UPDATE 1-Canada's Flaherty worried about France, European banks

Wed Feb 12, 2014 2:38pm EST

OTTAWA Feb 12 (Reuters) - The biggest risk to the Canadian economy is the financial health of Europe, particularly France, Finance Minister Jim Flaherty said on Wednesday, expressing marked concern about European banks.

Flaherty was speaking at a conference examining the 2014-15 federal budget that he presented the day before, and was asked what he was most worried about, and where his economic projections could go wrong.

"Europe. I'm still worried about Europe. I'm particularly worried about France," Flaherty said. "I think some of the European banks have not come clean. We still don't know what their books actually look like, and this is five, six, seven years into the crisis. And there's going to be some ugliness there, which will hurt the world economy when it becomes apparent."

France's banking regulator has for years insisted that the country's banking system is sound and that its method of regulation, which includes proprietary balance-sheet tests and on-the-spot checks, was vindicated by the lack of major bank failures during the financial crisis.

After euro-zone financial jitters in 2011 highlighted perceived weaknesses in French bank balance sheets, lenders BNP Paribas and Societe Generale sped up plans to sell assets to reinforce their capital strength.

Flaherty has been outspoken in his criticism of the state of European finances and banks throughout the Great Recession and its aftermath.

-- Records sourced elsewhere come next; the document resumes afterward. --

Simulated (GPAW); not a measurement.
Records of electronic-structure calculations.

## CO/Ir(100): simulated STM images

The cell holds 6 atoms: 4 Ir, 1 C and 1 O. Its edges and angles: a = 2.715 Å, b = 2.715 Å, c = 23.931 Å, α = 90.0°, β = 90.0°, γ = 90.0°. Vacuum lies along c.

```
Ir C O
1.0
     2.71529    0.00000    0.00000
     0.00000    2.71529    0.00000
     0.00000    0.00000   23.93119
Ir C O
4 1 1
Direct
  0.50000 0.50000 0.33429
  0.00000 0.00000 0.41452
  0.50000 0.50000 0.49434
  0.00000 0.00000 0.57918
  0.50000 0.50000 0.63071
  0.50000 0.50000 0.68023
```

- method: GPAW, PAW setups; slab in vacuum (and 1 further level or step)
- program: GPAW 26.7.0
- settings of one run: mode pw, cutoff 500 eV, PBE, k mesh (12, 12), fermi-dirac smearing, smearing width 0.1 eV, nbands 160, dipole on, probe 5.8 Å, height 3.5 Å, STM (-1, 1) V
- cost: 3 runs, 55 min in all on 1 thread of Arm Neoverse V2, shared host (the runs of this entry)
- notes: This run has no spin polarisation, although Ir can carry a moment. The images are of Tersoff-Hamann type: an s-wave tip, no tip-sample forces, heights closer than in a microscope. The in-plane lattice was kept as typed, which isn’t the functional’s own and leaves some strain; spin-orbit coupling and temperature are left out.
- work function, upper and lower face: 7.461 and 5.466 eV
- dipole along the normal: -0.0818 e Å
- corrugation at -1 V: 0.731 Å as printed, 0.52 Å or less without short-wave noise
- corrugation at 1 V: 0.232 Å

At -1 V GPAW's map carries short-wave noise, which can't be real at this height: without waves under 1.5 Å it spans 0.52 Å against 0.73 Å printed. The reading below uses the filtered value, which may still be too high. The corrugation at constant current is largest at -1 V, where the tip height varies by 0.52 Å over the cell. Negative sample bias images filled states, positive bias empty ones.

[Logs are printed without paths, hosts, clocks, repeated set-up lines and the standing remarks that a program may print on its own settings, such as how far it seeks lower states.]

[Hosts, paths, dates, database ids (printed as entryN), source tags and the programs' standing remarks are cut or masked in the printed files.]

In an interview on Global News' West Block television show on Sunday he said it was not clear that the French banking system had "gone through the sort of cleansing it needs to go through and that the American system has been through and most of the European banks have been through."

Bank of France Governor Christian Noyer criticized a recent study on the French banking sector on Wednesday and said there are no problems with the country's banks.

Also on Wednesday, French Finance Minister Pierre Moscovici said there was "nothing to fear" from French banks and asset quality reviews.